Kafka Loader Overview
Kafka is a popular pub-sub system in enterprise IT, offering a distributed and fault-tolerant real-time data pipeline. The Kafka Loader lets you integrate TigerGraph with a Kafka cluster and speed up your real-time data ingestion. The Kafka Loader is easily extensible using the many plugins available in the Kafka ecosystem.
The Kafka Loader consumes data in a Kafka cluster and loads data into the TigerGraph system.
Architecture
From a high level, a user provides instructions to the TigerGraph system through GSQL, and the external Kafka cluster loads data into TigerGraph’s RESTPP server. The following diagram demonstrates the Kafka Loader data architecture.
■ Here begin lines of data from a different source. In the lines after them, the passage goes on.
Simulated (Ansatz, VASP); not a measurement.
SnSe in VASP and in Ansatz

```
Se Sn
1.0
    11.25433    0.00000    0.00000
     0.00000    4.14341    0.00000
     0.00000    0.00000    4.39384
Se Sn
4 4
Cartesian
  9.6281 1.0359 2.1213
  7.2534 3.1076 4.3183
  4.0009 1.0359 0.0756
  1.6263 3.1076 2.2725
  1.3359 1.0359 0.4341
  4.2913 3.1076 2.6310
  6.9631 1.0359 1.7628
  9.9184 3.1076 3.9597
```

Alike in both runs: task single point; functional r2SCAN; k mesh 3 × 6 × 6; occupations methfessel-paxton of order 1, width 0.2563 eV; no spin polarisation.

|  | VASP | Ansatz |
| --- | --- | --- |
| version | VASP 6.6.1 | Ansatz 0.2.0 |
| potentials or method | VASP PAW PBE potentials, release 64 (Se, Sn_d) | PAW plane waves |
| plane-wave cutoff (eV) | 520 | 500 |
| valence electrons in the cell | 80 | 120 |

The Kafka loader doesn’t use consumer groups, and therefore doesn’t support HA. If a loading job is interrupted, you need to manually resume the loading job. A resumed job picks up from where it was stopped before and will not consume messages that have already been consumed. |
Supported file formats
-
CSV
-
JSON
-
Avro (when sourced from an external Kafka cluster)
NULL is not a valid input valid.
TigerGraph does not store NULL values. Therefore, your input data should not contain any NULLs. |
If the Kafka loader fails to parse messages due to formatting issues, the Kafka Loader skips the messages the fail to be parsed.